The week in which football fans marched on Premier League headquarters in central London ended yesterday with some 400 more descending on the National Football Centre, where the richest League in the world again found themselves under fire.

Andy Burnham, the former Culture, Media and Sport secretary, won prolonged applause when he told the annual Supporters Summit: "No Premier League football is worth £60. It's not that good. It's greed that makes a ticket cost that much. It shouldn't be the case that players are being paid what they are so supporters have to pay that much for a ticket. The message has got to go back that there needs to be some fairness here. It's time for the players, the clubs and everybody to think a bit more about those supporters."

Burnham described the formation of the Premier League in 1992 as "the moment when power was given way" and earned more applause by calling on the Football Association to assert their authority. "I don't want a government regulator, it's not the right answer, I want the FA to be the body that runs the game," he said. "If we carry on as we are, the FA will drift into irrelevance."

As an Everton supporter, he also criticised the loss of "competitive balance" in the League, claiming that young supporters of former champions like Everton, Aston Villa and Leeds could not realistically expect ever to see their team win the League again. After asking for recommendations from fans to be included in the next Labour Party general election manifesto, he suggested two things that football needed: more supporters' ownership of clubs and an independent regulator backed by a royal charter. "If you let the big and powerful run the sport, it will benefit the big and powerful," he said.
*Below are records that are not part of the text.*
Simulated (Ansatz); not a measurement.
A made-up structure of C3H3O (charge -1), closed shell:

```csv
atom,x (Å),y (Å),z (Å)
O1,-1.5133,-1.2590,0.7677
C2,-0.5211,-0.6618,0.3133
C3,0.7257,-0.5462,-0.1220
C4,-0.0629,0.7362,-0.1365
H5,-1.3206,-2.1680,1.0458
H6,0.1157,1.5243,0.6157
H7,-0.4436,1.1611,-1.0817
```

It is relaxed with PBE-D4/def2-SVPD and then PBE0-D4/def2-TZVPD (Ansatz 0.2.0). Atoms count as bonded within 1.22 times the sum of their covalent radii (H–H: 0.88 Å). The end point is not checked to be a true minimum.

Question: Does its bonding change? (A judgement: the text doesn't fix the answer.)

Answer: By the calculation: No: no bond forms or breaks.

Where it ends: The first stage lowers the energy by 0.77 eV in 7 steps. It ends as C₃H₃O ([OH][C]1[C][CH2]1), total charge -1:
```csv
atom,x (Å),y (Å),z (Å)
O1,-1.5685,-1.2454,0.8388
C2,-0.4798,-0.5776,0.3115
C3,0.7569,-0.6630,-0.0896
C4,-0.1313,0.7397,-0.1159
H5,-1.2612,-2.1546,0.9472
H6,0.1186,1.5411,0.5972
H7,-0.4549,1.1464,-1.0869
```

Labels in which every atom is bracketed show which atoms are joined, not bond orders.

Sitting next to Burnham on the top table, the outgoing FA chairman David Bernstein warned his successor, Greg Dyke, that he will need to rein in the Premier League to redress the sport's balance of power. Bernstein steps down in three weeks admitting that he has not been able to achieve as many changes as he wanted in the way the FA are run, with greater independence from the professional game.

"The big issue is the strength of the Premier League," he said. "It's a great product but its success has got out of balance. We need a strong independent FA to balance that. I hope Greg Dyke and others take that and move the issue on. Whether we can get that voluntarily or not is an open issue."

Many of the delegates present yesterday at the summit held by the Football Supporters Federation and Supporters Direct had been at the demonstration about ticket prices in London last Wednesday, when representatives held discussions with Premier League representatives. Kevin Miles, the FSF chief executive, said yesterday: "They were prepared to listen, with a degree of sympathy. I think they're concerned about the level of away fans attendances, which have gone down by 10 per cent. But they made the point that they don't set the prices, the clubs do."

Later yesterday, the chief executives of Aston Villa and Peterborough United backed the FSF's campaign for so-called safe standing by calling for small-scale trials. Villa's Paul Faulkner, who has already offered to stage one such trial based on the "rail seats" used with great success in Germany, said: "It may not work and people may not want it but let's have a grown-up and sensible debate about it."

Six Premier League clubs, including the three newly promoted ones, are known to be in favour and the FSF believes support will grow. Unlike the old-fashioned terraces, which were replaced by seating after 96 fans died at Hillsborough, Sheffield Wednesday's ground, in 1989, the modern system of "rail seats" comprises a continuous rail along each row to prevent crowd surging, with seats attached that can be either used or folded away according to the type of match.

Campaigners say a survey last year showed nine out of 10 supporters back the choice to sit or stand. Many stand anyway in seated areas, although stewards are supposed to make them sit down and clubs like Manchester United have had their ticket allocation reduced at some away games because of persistent standing. But the government, the Premier League and the Hillsborough Support Group remain opposed.

* The Premier League are to take legal action to make internet service providers block a website which streams live matches.

The governing body, which agreed a new worldwide TV deal worth about £5.5 billion over three years, is in the process of requesting a court order which would force ISPs to ban their customers from accessing www.FirstRow1.eu, a website based in Sweden.